Paik suggests that art should embrace the technologies of the information society. Paik presents himself as artist-shaman, synthesizing art and technology in an effort to exorcise the demons of a mass-consumer, technology obsessed society. Paik uses rejected media artifacts in his work, such as vintage television sets.


Wolf Vostell

“TV Dé-coll/age for Millions” (1959 ­ 1963)

     

3 minutes of blurred TV program. Because the broadcasting station has deliberately blurred the transmission quality of the film, millions of viewers take three minutes to notice that their TV set is not defective. (Presumably millions of people will fumble with their TV sets and try to adjust the picture.)
Peter Weibel pursued a similar idea in 'The Endless Sandwich.’

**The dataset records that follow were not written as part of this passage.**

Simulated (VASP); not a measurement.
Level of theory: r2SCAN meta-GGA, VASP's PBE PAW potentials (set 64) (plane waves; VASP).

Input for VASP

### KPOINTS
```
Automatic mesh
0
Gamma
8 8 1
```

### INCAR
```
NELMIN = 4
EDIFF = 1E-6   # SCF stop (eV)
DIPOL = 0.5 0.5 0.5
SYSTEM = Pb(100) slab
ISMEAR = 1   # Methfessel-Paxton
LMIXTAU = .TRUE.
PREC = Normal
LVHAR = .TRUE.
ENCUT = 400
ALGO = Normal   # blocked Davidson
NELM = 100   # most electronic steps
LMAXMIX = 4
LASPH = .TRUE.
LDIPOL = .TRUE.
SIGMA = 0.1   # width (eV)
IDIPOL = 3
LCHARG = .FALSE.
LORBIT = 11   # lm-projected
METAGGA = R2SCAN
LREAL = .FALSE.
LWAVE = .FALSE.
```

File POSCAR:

“TV for Millions” (1959 ­ 1967)

     

Planned for a TV broadcast in which the TV audience participates and acts. The events; images; words; recommendations or commands are aimed to rouse in the viewers active participation, involvement, and thoughts and actions running parallel to the broadcast.


Bill Viola

“Room for St. John of the Cross” (1983)

     

Since he began producing video art in the early 1970s, Bill Viola has explored ways to manipulate and restructure our perception of time and space through electronic media. In such video installations as Room for St. John of the Cross (1983), Viola has demonstrated the narrative potential of "dataspace," a territory of information in which all data exists in a continual present, outside the traditional definitions of time and space, available for use in endless juxtapositions.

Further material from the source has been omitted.